Ø Any establishment which has at the end of any financial year, accumulated losses equal to or exceeding its entire net worth and
Ø Any establishment engaged in manufacturing of Jute, Breed, Coir, and Guar Gum
Ø Any establishment seeking tax relief under Income Tax Act, 1961. Though Income Tax Act, 1961 does not specify any rate of contribution. However, the maximum contribution eligible for relief of tax under section 80C of the Act is 20% of salary or Rs. 10,000, whichever is less. The salary for this purpose consist of basic salary and dearness allowance, if the terms of employments so provide. It is also a condition that employer’s contribution should not exceed the employee’s contribution.

INTEREST RATE
The Central Government in consultation with the Central Board of Trustees fixes the rate of interest during the month of March / April every year. The rate of interest so fixed by the Central Government is credited to the members’ account on monthly running balance with effect from the last day of the year. The rate of interest for 1998-99 was notified as 12%, for the year 1999-2000,it was 11%, for the year 2000-2001, it was notified as 10.25%. Employees’ Provident Fund Organization (EPFO), on 15.09.2010, recommended that the interest rate for the year 2010-11 be increased from existing rate of 8.5% to 9%. The labour Ministry approved the proposal of increase in the rate of interest which was stagnant since 2005. Presently, the rate of interest with effect from 1.4.2011 is 9% p.a.

INVESTMENTS
The contributions paid in to the Provident Fund account are to be invested in accordance with the rules framed under the scheme, but subject to the provisions made under Rule 67 of the income tax Rules, 1962. Rule 67 of Income Tax Rules stipulates that subject to certain conditions, the Provident Fund moneys be invested as under:
Ø 25% of the investible amount should be invested in Central Government Securities as defined under section 2 of the Public Debt Act, 1944, created and issued by any State Government and or units of Mutual Funds which have been set up as dedicated funds for investment in Government Securities and which have been approved by Securities Exchange Board of India.
Ø 15% of the investible amount should be invested in any other negotiable securities, the principal whereof and interest whereof is fully and unconditionally guaranteed by the Central Government or any State Government except those covered under (iii) (a) below
Ø (a) 30% of investible amount should be invested in bonds / securities of public financial institution or of public sector bank and / or
Ø (b) 30% of investible amount should be invested in short duration (less than one year), Term Deposit Receipt (TDR) issued by Public Sector Banks.

WITHDRAWALS
Two kinds of withdrawals, viz. refundable and non-refundable withdrawals are permitted. Refundable withdrawals are allowed for meeting out expenditure in respect of sickness, marriage ceremonies, travel out of India and making good the damage caused to property due to natural calamity. Non- Refundable withdrawals are granted for investment purposes, viz. housing and insurance. An employee can withdraw 90% amount of P.F. at credit after attaining the age of 54 years or within one year before actual retirement on superannuation, whichever is later.
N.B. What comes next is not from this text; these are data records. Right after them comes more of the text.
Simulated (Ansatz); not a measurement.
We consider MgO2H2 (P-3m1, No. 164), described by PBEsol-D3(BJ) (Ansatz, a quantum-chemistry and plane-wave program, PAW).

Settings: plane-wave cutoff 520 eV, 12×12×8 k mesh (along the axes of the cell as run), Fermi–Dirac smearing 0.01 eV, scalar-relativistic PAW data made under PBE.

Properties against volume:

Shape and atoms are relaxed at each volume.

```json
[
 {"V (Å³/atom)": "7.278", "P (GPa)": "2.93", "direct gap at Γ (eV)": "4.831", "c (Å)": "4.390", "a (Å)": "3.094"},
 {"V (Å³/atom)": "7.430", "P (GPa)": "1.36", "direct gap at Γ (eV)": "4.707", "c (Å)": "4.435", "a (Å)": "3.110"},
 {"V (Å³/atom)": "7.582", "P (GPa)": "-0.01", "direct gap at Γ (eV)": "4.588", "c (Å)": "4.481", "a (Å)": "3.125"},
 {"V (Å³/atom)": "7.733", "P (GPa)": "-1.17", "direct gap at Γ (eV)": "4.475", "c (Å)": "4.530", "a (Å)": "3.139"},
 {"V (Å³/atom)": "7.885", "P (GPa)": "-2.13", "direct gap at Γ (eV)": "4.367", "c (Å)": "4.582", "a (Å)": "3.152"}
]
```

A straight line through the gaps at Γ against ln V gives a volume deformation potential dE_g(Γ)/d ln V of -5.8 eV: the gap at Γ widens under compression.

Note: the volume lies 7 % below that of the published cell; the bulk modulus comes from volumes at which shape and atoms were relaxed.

CONDITIONS FOR FULL PAYMENT
Full payment to the amount standing to the credit of employee is allowed, if he retires from service after attaining the age of 55 years/superannuation, whichever is later. However, Full payment is also allowed in the following circumstances:
Ø When member is terminated before attaining the age of 55 years/superannuation, as the case may be;
Ø When a member is retired on account of permanent or total disablement due to bodily or mental infirmity;
Ø When a member migrates from India for permanent settlement abroad or for taking employment abroad; and when the employer resorts to mass retrenchment.

CONDITION OF COMPLETION OF CONTINUOUS SERVICE OF TWO MONTHS FOR MAKING WITHDRAWAL
Under the following contingencies, a member is allowed to make withdrawals from the Fund, provided he has completed continuous services of two months from the date on which the application for withdrawal is made by the member concerned:
Ø Where the member of a closed establishment is transferred to Provident Fund and Miscellaneous Provision Act, 1952;
Ø Where a member is discharged and is given retrenchment compensation under Industrial Dispute Act, 1949.

NOMINATION
Every member has to give details of himself and details of his family. A member, if , is having a family, can nominate one  or more members of his family, to receive accumulated balance standing to the credit of the member in case of his premature death. If the member is having no family, he can nominate any person of his choice.
Family for the purpose of the Act, means wife/husband, children, whether married or unmarried, including legally adopted children and parents of the member.
A nominee can give a valid discharge and the proceeds received by the nominee are free from all encumbrances and would vest in the nominee after death of the member.
EXEMPTIONS
The Act provides the following exemptions:
Section 17(1) (a) grants exemption to an establishment which has covered its employees in a PF Scheme, which is not less favourable than EPF Scheme, 1952. For Such exempted establishment’s contributions are not less than those specified in Section 6 of the Act.
a.     Section 17 (i) (b) provides exemption to an establishment which gives to its covered employees PF, Pension or Gratuity benefits which on the whole are not less beneficial than those provided by the Act.
b.     Section 17(2) provided exemption to a class of employees under paragraph 27A of the EPF Scheme, 1952 where establishment has provided such class of employees with provident fund, gratuity or old age pension which are either separately or as a whole not less beneficial than those provided under the Act and the Scheme, and
c.      Under paragraph 27 of the Scheme, individual employees are granted exemption, where the employer provided them with PF, gratuity or old age pension which are not less favorable than the benefits provided under the Act and the Scheme.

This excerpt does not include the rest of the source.